As urban areas continue to grow, the challenge of rising temperatures and the urban heat island effect intensifies. A promising solution lies in the vertical greening of buildings through living walls, which not only enhance urban aesthetics but also contribute significantly to environmental sustainability.
A comprehensive study conducted by researchers from the Laboratory for Sustainable Technologies in Buildings (LOTZ), focuses on the intricate heat and mass transfer processes in living walls. Published in the prestigious Renewable and Sustainable Energy Reviews (IF = 16.3), the research highlights the crucial role living walls play in cooling urban environments, reducing energy consumption, and improving overall living conditions in densely populated areas.
Living walls, unlike traditional building facades, interact dynamically with their surroundings. They help mitigate the urban heat island effect by cooling the air through the processes of evapotranspiration and shading. However, despite their growing popularity, the science behind the thermal performance of living walls remains underexplored, particularly in terms of accurate modeling.
The study presents the first exhaustive review of existing models, analyzing how they capture the complex interactions between heat and mass within living walls. While many models borrow from green roof technology, they often fall short in addressing the unique aspects of vertical green structures, especially in dense urban settings.
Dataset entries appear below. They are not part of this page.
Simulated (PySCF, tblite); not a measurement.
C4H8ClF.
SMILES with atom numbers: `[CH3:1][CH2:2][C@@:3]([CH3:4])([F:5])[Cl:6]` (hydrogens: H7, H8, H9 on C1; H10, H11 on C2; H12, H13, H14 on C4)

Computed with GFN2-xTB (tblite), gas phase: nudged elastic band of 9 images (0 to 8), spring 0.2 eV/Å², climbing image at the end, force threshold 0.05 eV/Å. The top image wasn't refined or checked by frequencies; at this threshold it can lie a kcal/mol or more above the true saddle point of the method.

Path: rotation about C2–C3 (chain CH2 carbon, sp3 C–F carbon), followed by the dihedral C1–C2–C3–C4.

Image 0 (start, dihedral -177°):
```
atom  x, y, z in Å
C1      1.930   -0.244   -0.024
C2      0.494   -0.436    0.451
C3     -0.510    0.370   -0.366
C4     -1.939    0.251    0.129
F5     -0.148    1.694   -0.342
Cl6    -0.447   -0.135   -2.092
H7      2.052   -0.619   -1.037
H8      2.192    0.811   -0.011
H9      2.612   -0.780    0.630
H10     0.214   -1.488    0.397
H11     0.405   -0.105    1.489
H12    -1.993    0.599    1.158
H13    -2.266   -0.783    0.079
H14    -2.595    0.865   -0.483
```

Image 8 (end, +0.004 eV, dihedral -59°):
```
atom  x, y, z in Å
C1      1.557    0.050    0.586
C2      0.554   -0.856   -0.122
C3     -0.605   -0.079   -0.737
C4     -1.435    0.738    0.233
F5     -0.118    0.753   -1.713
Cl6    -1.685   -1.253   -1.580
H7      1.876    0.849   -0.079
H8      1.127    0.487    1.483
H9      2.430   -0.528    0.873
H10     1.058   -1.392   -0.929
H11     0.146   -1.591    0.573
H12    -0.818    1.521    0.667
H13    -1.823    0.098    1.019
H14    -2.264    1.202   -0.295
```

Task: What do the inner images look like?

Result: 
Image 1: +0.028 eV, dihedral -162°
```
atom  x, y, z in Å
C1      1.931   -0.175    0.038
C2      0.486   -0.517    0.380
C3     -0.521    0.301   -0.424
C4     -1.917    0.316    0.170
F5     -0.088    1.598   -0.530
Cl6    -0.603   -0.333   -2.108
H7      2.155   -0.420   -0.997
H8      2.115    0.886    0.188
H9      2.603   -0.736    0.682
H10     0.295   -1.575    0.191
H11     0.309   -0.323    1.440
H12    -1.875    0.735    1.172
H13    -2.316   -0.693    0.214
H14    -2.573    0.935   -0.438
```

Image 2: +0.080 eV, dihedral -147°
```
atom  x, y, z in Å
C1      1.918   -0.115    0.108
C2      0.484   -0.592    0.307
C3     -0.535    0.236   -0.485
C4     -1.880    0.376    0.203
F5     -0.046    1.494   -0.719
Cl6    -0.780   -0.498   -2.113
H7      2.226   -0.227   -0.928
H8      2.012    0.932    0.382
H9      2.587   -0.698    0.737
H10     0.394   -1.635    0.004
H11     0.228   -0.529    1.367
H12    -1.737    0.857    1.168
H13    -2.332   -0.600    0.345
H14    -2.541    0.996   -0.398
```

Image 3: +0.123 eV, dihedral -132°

One significant finding of the research is the inadequacy of current models to fully account for the variation in properties like moisture content across the different modules of a living wall, which can drastically affect thermal performance. Furthermore, the study points out the underestimation of the cooling effects provided by the air gaps behind these green facades.
To address these gaps, the Ljubljana team emphasizes the need for further development of mathematical models that consider a broader range of environmental conditions and more complex boundary conditions. Such advancements could revolutionize the design and implementation of living walls, making them not only more efficient but also more predictable in terms of energy savings and climate control.